DiamondLightSource / tickit

Event-based hardware simulation framework
Apache License 2.0
7 stars 0 forks source link

Inconsistent test failures due to sockets remaining open on zmq adapter #162

Open abbiemery opened 1 year ago

abbiemery commented 1 year ago

I've noticed a few times now that there are sporadic failures of CI jobs in the pytest stage due to socket issues. It is hard to replicate since there is no obvious decernable pattern to when they fail, but this needs investigating.

rosesyrett commented 1 year ago

I have investigated this, and I've narrowed down the cause of this issue. Importantly, I've found a fix for it:

The problem

This stems from the following test:

@pytest.mark.asyncio
async def test_socket_cleaned_up_on_cancel(
    mock_device: Device,
    mock_raise_interrupt: RaiseInterrupt,
) -> None:
    adapter_a = ZeroMqPushAdapter()
    adapter_b = ZeroMqPushAdapter()
    for adapter in (adapter_a, adapter_b):
        task = asyncio.create_task(
            adapter.run_forever(
                mock_device,
                mock_raise_interrupt,
            )
        )
        await adapter.send_message([b"test"])
        task.cancel()
        try:
            await task
        except asyncio.CancelledError:
            pass
        assert task.done()

What seems to happen is, occasionally when the for loop gets to the await adapter.send_message([]) line for the 2nd time, the socket from the previous run of the loop hasn't been shut down properly.

The fix

I've found threads like https://github.com/aio-libs/aiozmq/issues/72#issuecomment-280639202 and https://stackoverflow.com/questions/45805714/how-to-close-properly-with-aiozmq-zmq, which led me to find out about zmq's LINGER property, documented (here)[http://api.zeromq.org/2-1%3azmq-setsockopt#toc15]. This suggests that by default, when zmq connections are made and a message is sent (but hasn't been recieved by the peer), the message will just linger - to me this suggests that the connection will not fully close.
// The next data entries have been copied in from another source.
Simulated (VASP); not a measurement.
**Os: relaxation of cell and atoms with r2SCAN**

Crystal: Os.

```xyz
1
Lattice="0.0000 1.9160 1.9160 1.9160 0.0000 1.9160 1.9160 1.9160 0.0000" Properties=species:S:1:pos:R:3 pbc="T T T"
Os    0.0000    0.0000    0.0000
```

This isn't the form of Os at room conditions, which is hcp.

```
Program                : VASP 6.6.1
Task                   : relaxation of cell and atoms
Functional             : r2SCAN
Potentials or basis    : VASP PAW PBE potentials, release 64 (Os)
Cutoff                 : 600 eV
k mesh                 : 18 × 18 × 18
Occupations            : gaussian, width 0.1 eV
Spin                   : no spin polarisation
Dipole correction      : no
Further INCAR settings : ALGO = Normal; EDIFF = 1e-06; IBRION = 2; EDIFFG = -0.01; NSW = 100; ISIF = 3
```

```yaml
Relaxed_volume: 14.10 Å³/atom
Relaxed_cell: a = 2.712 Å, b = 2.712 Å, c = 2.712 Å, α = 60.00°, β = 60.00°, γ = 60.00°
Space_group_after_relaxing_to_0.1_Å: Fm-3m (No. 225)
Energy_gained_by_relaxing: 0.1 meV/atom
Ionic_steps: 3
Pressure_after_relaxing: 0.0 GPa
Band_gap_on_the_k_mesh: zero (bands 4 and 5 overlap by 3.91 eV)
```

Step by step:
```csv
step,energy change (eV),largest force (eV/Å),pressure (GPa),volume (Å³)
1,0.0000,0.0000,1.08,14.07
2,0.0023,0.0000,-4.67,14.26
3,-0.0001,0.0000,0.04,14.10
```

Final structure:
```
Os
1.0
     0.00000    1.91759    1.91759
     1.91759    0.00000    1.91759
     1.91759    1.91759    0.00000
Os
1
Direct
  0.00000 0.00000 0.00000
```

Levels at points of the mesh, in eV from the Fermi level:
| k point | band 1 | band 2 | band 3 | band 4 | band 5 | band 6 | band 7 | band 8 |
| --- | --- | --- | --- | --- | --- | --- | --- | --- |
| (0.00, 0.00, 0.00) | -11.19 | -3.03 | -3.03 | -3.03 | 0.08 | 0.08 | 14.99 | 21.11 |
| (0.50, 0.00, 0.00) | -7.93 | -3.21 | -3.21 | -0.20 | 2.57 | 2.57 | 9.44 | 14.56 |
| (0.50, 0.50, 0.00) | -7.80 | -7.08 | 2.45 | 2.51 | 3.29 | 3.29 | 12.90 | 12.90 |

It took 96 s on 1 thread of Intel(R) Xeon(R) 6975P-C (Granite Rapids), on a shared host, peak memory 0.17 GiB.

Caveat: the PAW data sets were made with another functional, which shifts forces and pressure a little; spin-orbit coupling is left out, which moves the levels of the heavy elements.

I've tried to fix this by doing:

async def create_zmq_push_socket(host: str, port: int) -> aiozmq.ZmqStream:
    addr = f"tcp://{host}:{port}"
    stream = await aiozmq.create_zmq_stream(zmq.PUSH, connect=addr, bind=addr)
    transport = cast(aiozmq.ZmqTransport, stream.transport)
    transport.setsockopt(zmq.LINGER, 0)

    return stream

But that hasn't seemed to help anything. So, I found another fix; aborting the stream transport. i.e. force killing it. Maybe in future we can investigate exactly why this is happening but... it's really quite annoying to debug aiozmq library as it's not consistently typed.

rosesyrett commented 1 year ago

After much deliberation, I've decided the fix to this is to move from aiozmq to pyzmq, as the latter is supported for later versions of python and has had successful CI jobs for recent releases (https://github.com/zeromq/pyzmq/tree/v25.0.2)